FireRedVAD-CoreML / README.md
illitan's picture
Upload README.md with huggingface_hub
df8717e verified
metadata
license: apache-2.0
base_model: FireRedTeam/FireRedVAD
tags:
  - voice-activity-detection
  - vad
  - coreml
  - apple
  - ios
  - macos
  - streaming
  - real-time
  - dfsmn
  - firered
pipeline_tag: voice-activity-detection
library_name: coremltools
language:
  - multilingual

FireRedVAD-CoreML

Core ML conversion of FireRedVAD Stream-VAD for real-time voice activity detection on Apple platforms (iOS 16+ / macOS 13+). Converted from the original PyTorch model by FireRedTeam/FireRedVAD.

Model Description

  • Original model: FireRedVAD by Xiaohongshu (小红书) FireRedTeam
  • Architecture: DFSMN (Deep Feedforward Sequential Memory Network) — 8 DFSMN blocks + 1 DNN layer
  • Variant: Stream-VAD (causal, lookahead=0), suitable for real-time streaming
  • Parameters: ~568K (extremely lightweight)
  • Model size: 2.2 MB (FP32)
  • Input: 80-dim log-Mel filterbank features (16kHz, 25ms frame, 10ms shift)
  • Output: Speech probability [0, 1] per frame
  • Language support: 100+ languages, 20+ Chinese dialects

Performance

Results from the FLEURS-VAD-102 benchmark (102 languages, 9,443 audio clips):

Metric FireRedVAD Silero-VAD TEN-VAD FunASR-VAD WebRTC-VAD
AUC-ROC 99.60 97.99 97.81 - -
F1 Score 97.57 95.95 95.19 90.91 52.30
False Alarm 2.69% 9.41% 15.47% 44.03% 2.83%
Miss Rate 3.62% 3.95% 2.95% 0.42% 64.15%

Core ML Model Specification

Inputs

Name Shape Type Description
feat [1, 1..512, 80] Float32 Log-Mel filterbank features (dynamic time axis)
cache_0 ~ cache_7 [1, 128, 19] Float32 FSMN lookback cache for each of the 8 layers

Outputs

Name Type Description
probs Float32 Speech probability, shape [1, T, 1]
new_cache_0 ~ new_cache_7 Float32 Updated lookback cache
  • Minimum deployment target: iOS 16 / macOS 13
  • Compute units: CPU + Neural Engine

Conversion

Converted from PyTorch using coremltools via the export script in FireRedASR2S. The Stream-VAD variant was selected for its causal (no lookahead) property, making it suitable for real-time streaming applications.

Usage

import CoreML

// Load model
let model = try FireRedVAD(configuration: .init())

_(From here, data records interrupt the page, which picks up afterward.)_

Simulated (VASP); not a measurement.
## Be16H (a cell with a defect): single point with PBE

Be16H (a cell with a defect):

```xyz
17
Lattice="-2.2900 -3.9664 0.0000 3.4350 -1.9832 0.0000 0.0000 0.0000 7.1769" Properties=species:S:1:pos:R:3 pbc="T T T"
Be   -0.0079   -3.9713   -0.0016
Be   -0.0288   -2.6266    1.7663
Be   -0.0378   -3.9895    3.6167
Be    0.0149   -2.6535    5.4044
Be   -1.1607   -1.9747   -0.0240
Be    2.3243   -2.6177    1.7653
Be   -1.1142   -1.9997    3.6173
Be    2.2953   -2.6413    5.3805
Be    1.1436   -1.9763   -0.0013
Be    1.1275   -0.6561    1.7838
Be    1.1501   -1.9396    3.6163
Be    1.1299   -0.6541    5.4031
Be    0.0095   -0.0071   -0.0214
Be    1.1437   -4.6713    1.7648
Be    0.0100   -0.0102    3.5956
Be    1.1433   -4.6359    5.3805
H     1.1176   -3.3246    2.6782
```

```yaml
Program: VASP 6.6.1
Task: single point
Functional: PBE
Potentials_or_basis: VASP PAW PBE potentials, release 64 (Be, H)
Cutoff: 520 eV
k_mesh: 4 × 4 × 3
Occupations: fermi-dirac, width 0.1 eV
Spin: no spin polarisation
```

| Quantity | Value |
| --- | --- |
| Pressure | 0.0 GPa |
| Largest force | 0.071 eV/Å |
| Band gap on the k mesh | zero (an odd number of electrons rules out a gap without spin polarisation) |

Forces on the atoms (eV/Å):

// Initialize caches (8 layers x [1, 128, 19])
var caches = (0..<8).map { _ in
    try! MLMultiArray(shape: [1, 128, 19], dataType: .float32)
}

// Process audio frame by frame
let input = FireRedVADInput(
    feat: fbankFeatures,       // [1, T, 80]
    cache_0: caches[0], cache_1: caches[1],
    cache_2: caches[2], cache_3: caches[3],
    cache_4: caches[4], cache_5: caches[5],
    cache_6: caches[6], cache_7: caches[7]
)
let output = try model.prediction(input: input)
let speechProb = output.probs  // [1, T, 1]

// Update caches for next frame
caches = [
    output.new_cache_0, output.new_cache_1,
    output.new_cache_2, output.new_cache_3,
    output.new_cache_4, output.new_cache_5,
    output.new_cache_6, output.new_cache_7
]

For a complete implementation with feature extraction, CMVN normalization, and speech state machine, see FireRedASRKit.

References

License

Apache 2.0, following the original FireRedVAD license.